Meet the tutor: Julia Roebuck
What degree did you do?
The official title was: BSc(Hons) Information Technology (Software Development) but it’s basically a Computer Science degree with a heavy emphasis on programming. I got a 2:1.
Where and when did you do it?
I did my degree at The University of Huddersfield and graduated in 1996. It’s a great place to study and a really good University (well I would say that wouldn’t I!!) It prepared me for work really well as it had close industry ties and meant we were taught the skills needed in the real world. I actually applied for the course when it was a Polytechnic and the year I started 1992, it turned into a University which was a nice surprise when I arrived!
What got you into Computing?
I was a bit of a late-comer to computing. I wasn’t very geeky with technology growing up. It was all a bit of a mystery to me and I remember being in a computing class at school aged about 12 listening to the teacher talking about zeros and ones and not understanding it! (They were teaching binary). Then, when I was 17 I went to college to do a BTEC National Diploma in Business and Finance because I didn’t know what else to do. As part of that course I did some Cobol programming and I loved it. It was then that I realised I wanted to work with computers. I applied to Huddersfield (Polytechnic) to do a degree and I’ve never looked back.
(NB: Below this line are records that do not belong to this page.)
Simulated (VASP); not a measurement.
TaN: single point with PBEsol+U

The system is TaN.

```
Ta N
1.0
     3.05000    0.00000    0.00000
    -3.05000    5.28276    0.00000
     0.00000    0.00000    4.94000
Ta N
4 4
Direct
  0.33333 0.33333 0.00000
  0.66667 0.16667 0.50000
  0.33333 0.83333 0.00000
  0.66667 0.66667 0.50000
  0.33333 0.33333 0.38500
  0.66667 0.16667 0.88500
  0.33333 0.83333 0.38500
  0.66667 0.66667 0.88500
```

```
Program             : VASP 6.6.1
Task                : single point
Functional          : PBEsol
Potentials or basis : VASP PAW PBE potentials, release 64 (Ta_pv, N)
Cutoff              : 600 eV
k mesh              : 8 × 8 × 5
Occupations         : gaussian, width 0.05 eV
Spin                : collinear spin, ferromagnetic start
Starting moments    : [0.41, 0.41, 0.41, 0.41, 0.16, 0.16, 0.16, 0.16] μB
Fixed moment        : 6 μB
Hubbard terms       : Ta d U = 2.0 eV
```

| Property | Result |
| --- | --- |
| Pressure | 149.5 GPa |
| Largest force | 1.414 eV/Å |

What programming languages do you know?
I’ve worked mainly in C++ and Java, but I’ve done lots of others: Python, Swift, Pascal, VB, SQL, T-SQL and Prolog. When I did my degree, Huddersfield Uni taught us how to learn new programming languages quickly so I try and pass that skill onto my students where possible.
What is your favourite language?
I have a soft spot for SQL and T-SQL : it’s used with Databases. Otherwise it’s Java.
What sort of things have you programmed?
All sorts of things: I’ve worked on dentistry software for the Swedish NHS, financing cars for Ford Credit, internet spreadbetting software, food manufacturing software, college course software and telecoms.
Would you recommend a career in Computing?
Definitely! It’s a particularly good career for women and girls and it really saddens me that there are so few women in computing. Also, there’s lots of jobs so someone qualified will never be out of work. If you have a degree in computing you can pretty much get access into any country of the world to work.
What do you like most about teaching?
I love seeing my students learn and develop their computing skills. When I started teaching I didn’t realise how much I’d want each student to do well. I really love their enthusiasm about the subject and it reminds me of when I discovered computers.
What do you do in your spare time?
I try and use as much of my spare time as possible playing the violin. I am an adult learner and started five years ago having never played before. I’ve passed up to grade 4 and am preparing for grade 5. I play in a local amateur orchestra and also fiddle for a local Morris Dance side. I also love swimming so go to the local pool as much as I can fit in.
Do you have any advice for new students?
Learning to program takes lots of practice (a bit like the violin!), so keep practicing as much as possible. It’s also a very big subject and there’s always something to learn so don’t expect to know it all.